Inter-Rater Reliability: Assessing Agreement among Observers in Research | Exams Psychology

Tutorials in Quantitative Methods for Psychology

2012, Vol. 8(1), p. 23-34.

Computing Inter-Rater Reliability for Observational Data:

An Overview and Tutorial

Kevin A. Hallgren

University of New Mexico

Many research designs require the assessment of inter-rater reliability (IRR) to

demonstrate consistency among observational ratings provided by multiple coders.

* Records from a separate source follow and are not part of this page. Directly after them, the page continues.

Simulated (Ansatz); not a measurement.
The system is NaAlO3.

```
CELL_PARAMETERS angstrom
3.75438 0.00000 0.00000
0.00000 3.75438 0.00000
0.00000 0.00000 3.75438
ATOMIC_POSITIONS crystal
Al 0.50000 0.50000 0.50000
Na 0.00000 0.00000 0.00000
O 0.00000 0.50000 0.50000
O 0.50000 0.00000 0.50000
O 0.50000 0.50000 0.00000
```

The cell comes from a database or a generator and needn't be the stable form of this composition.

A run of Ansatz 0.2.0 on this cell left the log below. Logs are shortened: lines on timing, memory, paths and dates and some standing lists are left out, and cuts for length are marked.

However, many studies use incorrect statistical procedures, fail to fully report the

information necessary to interpret their results, or do not address how IRR affects the

power of their subsequent analyses for hypothesis testing. This paper provides an

overview of methodological issues related to the assessment of IRR with a focus on

study design, selection of appropriate statistics, and the computation, interpretation,

and reporting of some commonly-used IRR statistics. Computational examples include

SPSS and R syntax for computing Cohen’s kappa and intra-class correlations to assess

IRR.

The assessment of inter-rater reliability (IRR, also called

inter-rater agreement) is often necessary for research designs

where data are collected through ratings provided by

trained or untrained coders. However, many studies use

incorrect statistical analyses to compute IRR, misinterpret

the results from IRR analyses, or fail to consider the

implications that IRR estimates have on statistical power for

subsequent analyses.

This paper will provide an overview of methodological

issues related to the assessment of IRR, including aspects of

study design, selection and computation of appropriate IRR

statistics, and interpreting and reporting results.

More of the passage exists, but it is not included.